Not running anything like that that I know of, unless macOS is injecting something by default.

I did see that the go tool is dynamically linked, so as an experiment I rebuilt the toolchain with CGO_ENABLED=0 and haven't been able to reproduce the crash. I'm not able to reliably reproduce the crash in the first place though, so this doesn't prove anything, just adds another data point.

@rsc
Copy link
Contributor

rsc commented Jan 25, 2017

Reproduced on 10.12.2 16C67 using the while loop in $GOPATH/src/camlistore.org.

@rsc
Copy link
Contributor

rsc commented Jan 25, 2017

I confirmed that the signal is arriving on the ordinary goroutine stack, and the stack trace for that goroutine at the time of the signal is:

syscall.RawSyscall(0x2, 0x0, 0x0, 0x0, 0x3, 0x3, 0x5c)
	/Users/rsc/go/src/syscall/asm_darwin_amd64.s:109 +0x25 fp=0xc420cf4e38 sp=0xc420cf4e30
syscall.forkAndExecInChild(0xc42072db90, 0xc4208b8210, 0x15, 0x15, 0xc420a78000, 0x40, 0x40, 0x0, 0xc4204ff2c0, 0xc420cf5110, ...)
	/Users/rsc/go/src/syscall/exec_bsd.go:69 +0xee fp=0xc420cf4f00 sp=0xc420cf4e38
syscall.forkExec(0xc42072dad0, 0x2b, 0xc420a643c0, 0x14, 0x14, 0xc420cf5110, 0x0, 0xc420cec118, 0xc420a1a9c0)
	/Users/rsc/go/src/syscall/exec_unix.go:193 +0x368 fp=0xc420cf5028 sp=0xc420cf4f00
syscall.StartProcess(0xc42072dad0, 0x2b, 0xc420a643c0, 0x14, 0x14, 0xc420cf5110, 0x2, 0x4, 0x0, 0x20)
	/Users/rsc/go/src/syscall/exec_unix.go:240 +0x64 fp=0xc420cf5080 sp=0xc420cf5028
os.startProcess(0xc42072dad0, 0x2b, 0xc420a643c0, 0x14, 0x14, 0xc420cf52b8, 0xc420778d90, 0x1, 0x0)
	/Users/rsc/go/src/os/exec_posix.go:45[436] 81429
 +0x1a3 fp=0xc420cf5168 sp=0xc420cf5080

That's the RawSyscall(SYS_FORK, ...) call that creates the child process.

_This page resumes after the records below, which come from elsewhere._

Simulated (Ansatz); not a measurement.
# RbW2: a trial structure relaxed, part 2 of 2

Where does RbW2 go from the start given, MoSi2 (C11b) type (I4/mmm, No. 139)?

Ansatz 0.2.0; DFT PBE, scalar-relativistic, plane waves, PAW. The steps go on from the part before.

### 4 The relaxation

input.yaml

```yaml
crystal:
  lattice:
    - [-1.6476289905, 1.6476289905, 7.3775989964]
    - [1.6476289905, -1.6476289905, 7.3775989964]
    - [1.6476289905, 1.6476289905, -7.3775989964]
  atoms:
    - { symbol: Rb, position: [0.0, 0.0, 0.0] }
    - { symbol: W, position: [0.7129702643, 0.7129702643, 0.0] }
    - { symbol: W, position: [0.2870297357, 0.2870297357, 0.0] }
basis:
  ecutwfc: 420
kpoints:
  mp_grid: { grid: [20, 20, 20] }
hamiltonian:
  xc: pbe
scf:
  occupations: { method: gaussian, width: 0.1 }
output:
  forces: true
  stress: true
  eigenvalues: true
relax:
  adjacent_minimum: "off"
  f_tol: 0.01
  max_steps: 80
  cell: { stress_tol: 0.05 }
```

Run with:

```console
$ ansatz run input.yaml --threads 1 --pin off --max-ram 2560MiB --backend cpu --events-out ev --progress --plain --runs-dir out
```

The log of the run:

I changed the runtime to record its own pid at init time and then at the time of the signal print both the init-time pid and the current pid. That appears to confirm that the signal has been received in the child process (at least not in the parent process!), before the child process has gotten a chance to continue executing after the fork system call.

It looks like kill -2 % is sending the signal to the background job's process group, not the parent pid (confirmed by looking at Apple's bash-103 source code: jobs.c is full of killpg calls). If the child has just been created, then it's in the process group and gets the signal but apparently has had alternate signal stack information cleared.

When we create a new thread we mask all signals, make the new thread, and then bring back the signals. We could do the same for fork, using the beforefork and afterfork runtime hooks, except there is no good time to run the afterfork hook and turn signals back on. Any window between 'after the fork' and 'before the exec' where signals are enabled will confuse the runtime if a signal is received. And we can't start the child with signals masked off, or it will likely keep them masked off.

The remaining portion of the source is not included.